Roadtripping through Asian American history on the Colorado Plateau

Hello everyone! This is Julia and I wanted to share a bit about our experience on the road driving through the Colorado Plateau on our way to Rock Springs, WY! After leaving Iowa and driving through Nebraska and Eastern Colorado we made it to the mountains. We were all in awe driving past 14,000 foot mountains and watching as the alpine landscape turned into mesas and canyons along I-70.

In Utah we had the opportunity to visit two National Parks and a National Monument and camp along the way for the Fourth of July weekend.

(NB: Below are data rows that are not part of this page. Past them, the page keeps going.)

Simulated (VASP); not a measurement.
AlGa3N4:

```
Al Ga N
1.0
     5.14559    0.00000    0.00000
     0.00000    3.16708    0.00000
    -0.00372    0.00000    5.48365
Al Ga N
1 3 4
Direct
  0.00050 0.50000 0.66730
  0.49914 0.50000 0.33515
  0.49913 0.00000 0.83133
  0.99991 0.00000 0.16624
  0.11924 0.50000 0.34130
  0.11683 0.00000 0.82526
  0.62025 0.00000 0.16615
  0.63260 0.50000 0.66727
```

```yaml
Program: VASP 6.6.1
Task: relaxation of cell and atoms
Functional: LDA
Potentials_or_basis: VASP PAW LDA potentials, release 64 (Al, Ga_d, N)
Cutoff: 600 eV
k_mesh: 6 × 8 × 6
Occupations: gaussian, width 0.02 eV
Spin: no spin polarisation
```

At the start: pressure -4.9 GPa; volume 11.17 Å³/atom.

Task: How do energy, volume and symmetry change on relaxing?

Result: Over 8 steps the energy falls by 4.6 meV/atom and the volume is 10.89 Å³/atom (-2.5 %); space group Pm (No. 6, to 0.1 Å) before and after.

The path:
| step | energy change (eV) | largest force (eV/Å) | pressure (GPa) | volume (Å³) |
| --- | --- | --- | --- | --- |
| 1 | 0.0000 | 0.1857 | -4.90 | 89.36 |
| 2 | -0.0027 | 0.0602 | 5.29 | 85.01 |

The first park that we visited was Arches National Park where we hiked to the iconic Delicate Arch. Coming from the rolling prairies of Iowa, hiking straight up the sandstone was certainly a change of pace, but we were all completely amazed by the formations of sandstone and limestone around us and so eager to make it to the top. At the start of our hike (3 miles roundtrip) to Delicate Arch, we were able to stop and look at a petroglyph created by Indigenous people who lived here in the past. As historical archaeologists, petroglyphs are usually outside of our field of focus, but the presence of horses in several of the petroglyph figures helped us determine that at least part of the panel was created post-European contact. It was really fun getting to dabble in a different part of archaeology! 

Once we reached Delicate Arch we got to enjoy the spectacular view of the surrounding landscape and of course take pictures under the arch that we hiked all that way to see! A fellow MAP student said that our hike in Arches made her feel like she was in a National Parks advertisement. 

Later that day we went to Canyonlands National Park, which was a new experience for all of us. Our limited time and the afternoon heat prevented us from hiking but we got to drive around and visit all the viewpoints in the Island In The Sky section of the park. The landscape can best be described as completely epic and so unusual; it was hard to believe we were still on Earth, let alone in the US, while looking at canyons inside of canyons inside of canyons.

After leaving Canyonlands we headed out to our remote campsite near Castle Valley run by the Bureau of Land Management. At our campground we watched the sun set over the desert, ate delicious brats that we cooked, had angel food cake with berries, and reflected on our wonderful day.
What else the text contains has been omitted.